Last month it emerged that the details of almost 19,000 people fleeing the Taliban who had applied to move to the UK were leaked when an official emailed a spreadsheet that contained a hidden tab with the information.

Documents released by the Information Commissioner’s Office (ICO) also show that staff there raised concerns about why the body had not issued a fine to the MoD.

The MoD said they had worked to improve data security, but an ICO spokesperson said the government had not yet done enough to learn the lessons.

According to an ICO memo, guidance in place at the time of the leak showed that the “MoD was aware of the risks of sharing data and explicitly referenced the need to remove hidden data from datasets”.

Hidden tabs are a common feature in spreadsheet software and make information invisible to the user, but still easily accessible if the settings on a document are changed.

The government estimates that the 2022 leak, which led to an emergency resettlement scheme for people at risk of persecution by the Taliban, will eventually cost around £850m.

The leaked document contained the names, contact details and, in some cases, family information of thousands of people who believed their association with British forces during the Afghanistan war could leave them at risk of harm.

A super-injunction granted by the High Court in September 2023 prevented the incident being reported for almost two years, before the order was lifted last month.

Shortly after the MoD became aware of the data breach in 2023, they informed the UK’s data regulator, the ICO. The two bodies held a number of secret meetings over the next two years and documents published by the regulator reveal some of what was discussed.

They say that government officials described the leak as likely “the most expensive email ever sent”, and internal emails also show that ICO staff raised concerns about why the body had chosen not to independently investigate the MoD or issue a fine.

Data breaches by public bodies must legally be reported to the ICO, which can then decide to investigate and potentially fine the organisation responsible.

ICO staff privately discussed the potential “reputational risk” to the regulator after it chose not to take action against the MoD, despite issuing a £350k fine for a much smaller Afghan data breach in 2023.

In an email sent the afternoon before the leak became public, one ICO staff member said their justification for not fining the government was still an “imperfect answer”.

The documents were published by the ICO earlier this month following a Freedom of Information request which was not submitted by the BBC.

Written notes were forbidden during the secret meetings, but an ICO memo detailing the whole timeline was drawn up after the incident became public just last month.

The memo says the MoD took “intensive measures to recover and delete data from all identified sources” and “limit loss of control” after the breach was discovered.

In a private email discussion, one ICO staff member questioned why it was “taking so long to decide whether to investigate” and said “if I was a journalist I would ask why has it taken two years to ascertain whether or not to take action”.

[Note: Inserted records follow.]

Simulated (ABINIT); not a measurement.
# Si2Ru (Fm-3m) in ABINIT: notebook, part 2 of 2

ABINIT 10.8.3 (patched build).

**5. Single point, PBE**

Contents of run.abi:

Another said the ICO had played a “significant role” but said “the reality is that we have only been able to review information in situ and been reliant on the MoD to gather evidence under our guidance”.

Documents show the ICO ultimately decided against sanctioning the MoD because it did not want to “impose additional cost to the taxpayer”.

Last week, BBC News revealed there had been 49 separate data breaches in the past four years at the unit handling relocation applications from Afghans seeking safety in the UK.

An ICO spokesperson said they had “focused clearly on making sure that the causes of breaches were identified, rectified and lessons learned”.

They said the government had “not yet done enough to achieve the pace of changes” required and said they had asked for “assurances that necessary improvements are being made and standards are being raised”.

An MoD spokesperson said the government had worked to “improve data security across the department through better software, training and data experts”.

They added: “We have worked hand-in-hand with the ICO during an internal investigation and accepted all recommendations in full to ensure a similar incident doesn’t happen again.”

It comes as it emerged the UK’s Information Commissioner has urged the government to do more to prevent data breaches, such as the Afghan leak.

In July – after the Afghan breach was made public – the commissioner John Edwards wrote a letter to the Chancellor of the Duchy of Lancaster, Pat McFadden, saying the government “needs to go further and faster to ensure Whitehall, and the wider public sector put their practices in order”.

The commissioner said ministers should “as a matter of urgency” fully implement the recommendations of an information security review carried out in the wake of a string of public sector data breaches.

The review, undertaken in 2023 by the previous Tory government, was made public for the first time on Thursday after pressure from Dame Chi Onwurah, chairwoman of the Science, Innovation and Technology Committee.

She said the government “still has questions to answer” about the review and why only 12 of the 14 recommendations have been implemented.

In a letter to Dame Chi, McFadden said “good progress” had been made on improving data standards “but we must guard against complacency”.

“This is an area on which we must keep a consistent focus to ensure standards continue to improve,” McFadden said.